While today remained clear, it was hella windy. I had 40mph winds during most of the entire trip, and it finally got really cold when I got to Iowa where it's a balmy 16ºF/-9ºC outside. Surprisingly, there weren't many (any?) windmills in Nebraska to take advantage of all this free wind energy, but Iowa sure seemed to have plenty. Does Nebraska prefer burning coal to capturing free winds for energy?
Some photos
Everyone should know The Pony Express was a flash-in-pan startup that quickly failed, replaced by a superior technology
Driving across the country on this trip, I followed a lot of the Oregon trail and the Pony Express trail, and there were dozens of signs, monuments, statues, plaques, and sites where you could stand on the trails, and see where they started and where they ended.
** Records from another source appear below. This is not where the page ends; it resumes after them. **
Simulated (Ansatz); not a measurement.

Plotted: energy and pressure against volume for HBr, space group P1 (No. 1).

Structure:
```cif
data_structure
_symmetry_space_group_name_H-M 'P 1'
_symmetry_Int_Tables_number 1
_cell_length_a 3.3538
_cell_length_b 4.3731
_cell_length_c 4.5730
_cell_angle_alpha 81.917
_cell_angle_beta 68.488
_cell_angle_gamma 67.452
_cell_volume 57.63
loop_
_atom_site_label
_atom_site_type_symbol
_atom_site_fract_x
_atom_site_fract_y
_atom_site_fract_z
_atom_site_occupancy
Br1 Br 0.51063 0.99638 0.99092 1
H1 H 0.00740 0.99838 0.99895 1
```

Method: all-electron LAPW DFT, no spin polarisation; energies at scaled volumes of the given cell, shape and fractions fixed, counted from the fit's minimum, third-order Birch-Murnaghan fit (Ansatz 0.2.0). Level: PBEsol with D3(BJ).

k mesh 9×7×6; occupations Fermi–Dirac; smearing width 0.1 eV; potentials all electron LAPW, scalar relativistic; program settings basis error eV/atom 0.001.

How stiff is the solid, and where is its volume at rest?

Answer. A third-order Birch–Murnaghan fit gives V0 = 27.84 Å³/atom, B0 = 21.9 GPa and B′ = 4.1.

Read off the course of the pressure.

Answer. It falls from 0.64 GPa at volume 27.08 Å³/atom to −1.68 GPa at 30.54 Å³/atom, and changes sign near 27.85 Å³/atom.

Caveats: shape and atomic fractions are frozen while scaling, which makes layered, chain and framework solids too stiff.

I've heard about the Pony Express all my life in US History classes growing up and it comes up often as an example of American ingenuity. We were told that taking a letter across the US by stagecoach took many weeks to several months, as stagecoaches generally only covered 25 miles a day. The Pony Express offered a cross country trip for a letter or package in only 10 days, which was impressive, and yeah, sure that's way faster (ignoring all the fighting with natives on their land that the Pony Express rode horses through).
BUT IT ONLY EXISTED FOR 18 MONTHS BEFORE THEY FOLDED!
I just learned that last fact maybe a month ago, reading Wikipedia, and I previously had no idea. It's such a central story of the West that is taught to all American kids in school, and it comes up constantly in our culture, but I didn't know until recently that it started in 1860, then shuttered before the end of 1861 because a cross-country telegraph was faster, cheaper, and less dangerous.
All those kids history books mentioning the Pony Express and all the monuments set aside to highlight it and then you realize how short its own existence was. Heck, you can say other ground-breaking startup ideas like Kozmo, WebVan, and Pets.com lasted much longer than the Pony Express ever did.
Where is the statue of a Kozmo delivery person astride their mighty orange Vespa bringing me a copy of Tony Hawk Pro Skater for the Playstation and a carton of Theraflu on the rare sick days I took in San Francisco in 2000?
It's important to remind drivers that Jesus died at least once every 50 miles
I never took any photos of this, but sheesh, there are tons of billboards and handmade signs on farmers' lands telling you about Jesus and his death and your influence on that via all the sinning you are doing. It started in Oregon, and went through every other state but boy did it pick up in Nebraska. I need to remember to commit some more sins on this trip, I don't want to let the big guy down since he did me such a solid.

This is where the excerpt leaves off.